The proton mass is 938 MeV. People often claim that
(A) The proton is a bound state of two up quarks and one down quark, with the three quarks contributing a total rest mass of $2 \times (2.2 \text{ MeV}) + (4.7 \text{ MeV}) = 9.1 \text{ MeV}$ (about 1% of the proton mass), and the other 99% coming from "QCD binding energy".
People further claim that
(B) The "QCD binding energy"'s contribution to the proton mass is independent of the Higgs field. Therefore, only 1% of the proton mass comes from the Higgs field.
Claim (A) is perhaps defensible as a heuristic explanation, although it sweeps a lot of subtleties under the rug. (For example, in a non-QCD context, binding energy (as usually defined) always decreases a bound state's energy below that of its constituent parts - the opposite of what happens in hadrons.) But as I understand it, claim (B) is simply incorrect.
As explained here, the proton ground state is best thought of not as a bound state of exactly three quarks, but instead as a superposition of many different huge collections of quarks and antiquarks, each of which has total up quark number 2 (i.e. two more up quarks than up antiquarks) and total down quark number 1 (i.e. one more down quark than down antiquark).
This is sometimes described as "two 'valence' up quarks and one 'valence' down quark, surrounded by a huge 'sea' of quark-antiquark pairs". In my opinion, this description is also misleading, because it implies that there are three specific "valence" quarks that are "real", while the other "sea" quarks are just "virtual" and physically distinct from the valence quarks. In fact, every individual quark is physically on the exact same footing. In particular, I believe that all of the quarks gain a mass contribution from the Higgs mechanism.
As Prof. Strassler explains in the link above, the proton mass is best throught of as arising from the sum of three contributing terms:
- The sum of the rest energies of all of the (many!) quarks and antiquarks
- The kinetic energy of the quarks, antiquarks, and gluons
- The binding energy stored in the gluon fields, which is negative and actually decreases the proton mass relative to what it would be if the quarks did not interact.
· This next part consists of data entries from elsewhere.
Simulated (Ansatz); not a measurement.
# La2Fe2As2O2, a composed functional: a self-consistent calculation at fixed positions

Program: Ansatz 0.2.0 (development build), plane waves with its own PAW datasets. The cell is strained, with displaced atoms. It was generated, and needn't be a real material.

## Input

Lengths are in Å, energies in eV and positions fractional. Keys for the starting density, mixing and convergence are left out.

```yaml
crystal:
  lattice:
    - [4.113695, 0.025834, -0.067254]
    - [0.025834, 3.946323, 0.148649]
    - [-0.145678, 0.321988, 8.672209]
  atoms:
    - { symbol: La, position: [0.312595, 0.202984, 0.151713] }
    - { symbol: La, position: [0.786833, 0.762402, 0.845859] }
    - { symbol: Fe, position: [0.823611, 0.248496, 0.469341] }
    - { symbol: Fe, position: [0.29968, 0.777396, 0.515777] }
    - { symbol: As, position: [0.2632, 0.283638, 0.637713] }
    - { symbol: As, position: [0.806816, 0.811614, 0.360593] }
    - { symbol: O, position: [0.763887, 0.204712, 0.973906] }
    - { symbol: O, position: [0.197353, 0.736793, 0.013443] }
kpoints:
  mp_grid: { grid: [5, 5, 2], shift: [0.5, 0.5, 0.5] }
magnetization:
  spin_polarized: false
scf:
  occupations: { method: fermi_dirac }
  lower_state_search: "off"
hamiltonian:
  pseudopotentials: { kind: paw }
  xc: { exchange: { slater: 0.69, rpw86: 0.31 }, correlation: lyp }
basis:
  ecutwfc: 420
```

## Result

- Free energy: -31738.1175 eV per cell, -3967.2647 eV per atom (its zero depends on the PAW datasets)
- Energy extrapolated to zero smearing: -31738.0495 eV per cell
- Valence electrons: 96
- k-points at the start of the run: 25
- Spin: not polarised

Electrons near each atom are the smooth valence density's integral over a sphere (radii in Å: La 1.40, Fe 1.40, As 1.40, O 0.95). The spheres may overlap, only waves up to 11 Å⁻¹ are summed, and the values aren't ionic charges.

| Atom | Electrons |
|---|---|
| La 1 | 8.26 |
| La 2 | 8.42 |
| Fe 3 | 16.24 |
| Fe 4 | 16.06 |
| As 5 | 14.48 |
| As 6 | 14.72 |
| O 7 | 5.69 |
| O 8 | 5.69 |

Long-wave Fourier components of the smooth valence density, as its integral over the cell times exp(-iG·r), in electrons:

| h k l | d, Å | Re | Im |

I believe that the Higgs mechanism is responsible for the contribution (1), which is much larger than the naive 9.1 MeV from just three quarks, and therefore much more than 1% of the proton mass. Is this correct?
Also, do we have any kind of quantitative estimate of the contribution of each of these three terms? The number of up quarks and the number of up antiquarks are individually indefinite, but can we numerically estimate their ground-state expectation values in order to estimate (1)? I know that QCD is strongly enough interacting that it's not particularly useful to think in terms of individual quarks, but I'm curious whether anyone's attempted that calculation.